Baker’s pond has just undergone another face lift, including extending the pegs and paths, many of which are now suitable for disabled access, providing a toilet and landscaping. The story of Baker’s begining at the start of the 20th century is detailed below.
History – The last 100 years and more
The Kilnhurst and District Angling Alliance would like to thank the following for their help in changing what once was a dirty polluted pond into the delightful facility it is today.
- Ben Bailey Homes
- The Environment Agency
- The Coalfield’s Regeneration Trust
- Groundwork Dearne Valley
And last but not least Dennis and Tony.
Baker’s Pond is so called after John Baker, who established a steelworks, John Baker and Co, on the site in 1903. Regrettably John died one year later while the site was being cleared and it was left to his son George, to develop the business of producing railway tyres, wheels and axles. George Baker was an energetic and inventive man and oversaw, in 1906, the development of a steelplant, and the use of steel to replace the previous practice of using iron.
During the First World War however the plant was turned over to munitions and the company, staffed mainly by women, produced over 6 million shells.
But it was after the War that the company made one of its biggest steps forward, when George, together with his nephew Henry who joined the company in 1925, secretly developed the first forging manipulator to be used in the UK. The new equipment revolutionised axle production boosting output, and in 1929 the company expanded and took over Henry Bessemer and became Baker and Bessemer Ltd.
Production was halted again by the Second World War when once again the business turned to producing not only shells but also armour piercing nose caps, anti aircraft rocket bodies, and bogies for Churchill tanks.
In 1963 the company was taken over by the United Steel Companies Ltd and the English Steel Corporation and closed. The picture below shows the site of Baker and Bessemer, with the pond on the left, soon after the works had been closed, and the steel plant which stood on the open space to the right, demolished.
Throughout its life Baker and Bessemer produced hundreds of thousands of tyres, wheels, and axles selling them not only in the UK but also throughout the world as railways expanded.
This period of industrialisation however gave little thought to the environment and the pond was seen simply as a water supply and somewhere to dispose of waste. Throughout the period and since, for it wasn’t until the mid 90’s that the local canals and river Don began to hold fish, anglers at the plant had to travel to go fishing. They usually did this via trains from the local stations, now also closed, travelling to such places as Ulleskelf on the river Wharfe or the Stainforth and Keadby canal, or the Keadby drains. During these trips anglers would often bring fish back with them to stock in the pond. Of course few if any survived and it wasn’t until later that a few small fish started to appear. During the same period youngsters walking to school would look through , or sometimes make holes in the fence in order to seek minnows.
Following the closure of the steelworks smaller engineering businesses began to operate on the site but for the next 25 years angling remained prohibited for all but employees of the companies that superseded Baker’s.
The picture above shows the pond in 2002 with Samuel Strapping in the back-ground. A further picture, below, shows part of the same factory looking from Wharf road where new houses have been built.

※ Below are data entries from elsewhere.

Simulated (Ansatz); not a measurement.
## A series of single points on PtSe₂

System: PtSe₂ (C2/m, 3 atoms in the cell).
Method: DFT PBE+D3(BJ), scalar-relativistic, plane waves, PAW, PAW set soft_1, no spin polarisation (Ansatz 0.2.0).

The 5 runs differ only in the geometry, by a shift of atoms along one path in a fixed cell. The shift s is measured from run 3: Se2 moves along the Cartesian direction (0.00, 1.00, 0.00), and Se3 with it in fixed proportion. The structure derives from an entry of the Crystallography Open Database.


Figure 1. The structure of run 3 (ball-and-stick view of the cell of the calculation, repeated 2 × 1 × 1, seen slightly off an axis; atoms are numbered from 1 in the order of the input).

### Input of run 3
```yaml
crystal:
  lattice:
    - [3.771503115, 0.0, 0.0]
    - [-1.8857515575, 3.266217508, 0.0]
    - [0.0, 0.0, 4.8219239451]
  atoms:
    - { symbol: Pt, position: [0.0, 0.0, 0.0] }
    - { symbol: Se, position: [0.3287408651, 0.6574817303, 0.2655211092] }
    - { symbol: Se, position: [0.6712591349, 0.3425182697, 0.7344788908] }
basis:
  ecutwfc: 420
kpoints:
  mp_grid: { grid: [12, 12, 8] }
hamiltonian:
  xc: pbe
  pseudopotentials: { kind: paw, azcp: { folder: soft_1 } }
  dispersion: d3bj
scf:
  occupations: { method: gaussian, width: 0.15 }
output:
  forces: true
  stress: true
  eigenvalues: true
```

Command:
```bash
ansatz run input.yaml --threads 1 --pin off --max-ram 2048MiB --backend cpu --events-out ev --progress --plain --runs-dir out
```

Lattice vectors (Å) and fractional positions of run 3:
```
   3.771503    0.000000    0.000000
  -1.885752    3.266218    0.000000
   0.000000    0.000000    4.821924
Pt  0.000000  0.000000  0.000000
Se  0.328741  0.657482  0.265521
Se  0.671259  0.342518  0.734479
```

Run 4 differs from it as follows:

During this period the pond had developed an extremely large population of rudd, the golden scaled fish with bright red fins. But all was not as well as might be expected, a result of the fact that water was extracted from the pond and used as cooling water before being returned to the pond hot. As a result the rudd numbered thousands but were small and stunted. Indeed an assessment by the Environment Agency showed a hand sized bream which weighed just ounces was seven years old!
The situation was to change however in the mid 1990’s when Groundwork Dearne Valley was established to carry out significant environmental improvements to three mining villages in the Don and Dearne valleys, and Kilnhurst was chosen as one. Part of their consultation was to seek the views of local people who expressed a wish to have a local angling club providing local facilities for local people. One of main wishes of the villagers was to gain access to Baker’s Pond.
As a result four local angling clubs, including Phoenix and Parkgate AC, joined together in 1997 to form the Kilnhurst and District Angling Alliance, each club pooling it’s interests for the joint benefit of their members and for members of the public.
Soon afterwards the formation of the Alliance, Groundwork persuaded the business which owned Baker’s to agree to the Alliance having access to part of the pond to fish.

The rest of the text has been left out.